Mark Cuban has proposed a federal tax on AI tokens — under 50 cents per million tokens — aimed at pushing large model operators toward efficiency while raising roughly $10 billion annually. The proposal, which exempts open-source models and local inference, enters a debate over AI energy consumption and government oversight. Cuban made the pitch this week, tying it to lessons from crypto regulation.
How the tax would work
The rate is tiny: less than half a cent per million tokens processed by large language models. Cuban says the fee would push big operators to optimize their compute, cutting waste. He estimates it'd generate about $10 billion in the first year, with that number growing as inference demand climbs. The motivation isn't just revenue — it's energy. Data centers for large models are draining U.S. power grids, and Cuban argues a usage tax forces efficiency better than voluntary pledges.

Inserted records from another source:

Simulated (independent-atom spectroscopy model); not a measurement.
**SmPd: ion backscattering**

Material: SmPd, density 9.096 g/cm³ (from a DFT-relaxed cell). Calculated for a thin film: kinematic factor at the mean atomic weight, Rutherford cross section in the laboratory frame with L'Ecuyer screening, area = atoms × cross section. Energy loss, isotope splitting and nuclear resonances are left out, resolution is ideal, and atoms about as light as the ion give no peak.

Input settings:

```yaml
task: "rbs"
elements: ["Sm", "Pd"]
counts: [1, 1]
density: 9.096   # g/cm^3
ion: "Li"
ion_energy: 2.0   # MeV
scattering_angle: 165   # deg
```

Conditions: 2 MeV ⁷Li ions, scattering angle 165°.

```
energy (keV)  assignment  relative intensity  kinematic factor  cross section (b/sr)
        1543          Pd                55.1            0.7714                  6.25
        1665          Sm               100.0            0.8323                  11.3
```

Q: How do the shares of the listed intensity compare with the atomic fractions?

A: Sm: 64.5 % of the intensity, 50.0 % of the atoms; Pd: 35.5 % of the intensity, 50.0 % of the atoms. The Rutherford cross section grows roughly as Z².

Open-source models and any inference running locally — on a user's own machine — are exempt. That carve-out is meant to avoid stifling small developers or hobbyists.
Critics push back
Not everyone is buying it. Anduril founder Palmer Luckey argues the tax would hurt American AI firms, driving customers to foreign models that face no such fee. He also warns it'd create the infrastructure for government tracking of who's using AI and for what. The tracking concern, Luckey says, amounts to a surveillance mechanism disguised as a green policy.
Cuban's regulatory framing
Cuban himself draws a parallel to the early crypto days. He notes that resistance to regulation was fierce at first, but eventually the industry started lobbying for clear rules rather than fighting every proposal. He's suggesting the AI sector might follow the same arc — better to engage now than get hit with something worse later.
Congressional appetite — or lack of it
The proposal currently has little support in Congress and is unlikely to advance this session. Lawmakers are still figuring out their stance on AI broadly, and a new tax isn't a priority. But the energy problem isn't going away — data center buildouts are only accelerating. Whether Cuban's idea gains traction later or some other mechanism emerges, the debate over who pays for AI's power hunger is just getting started.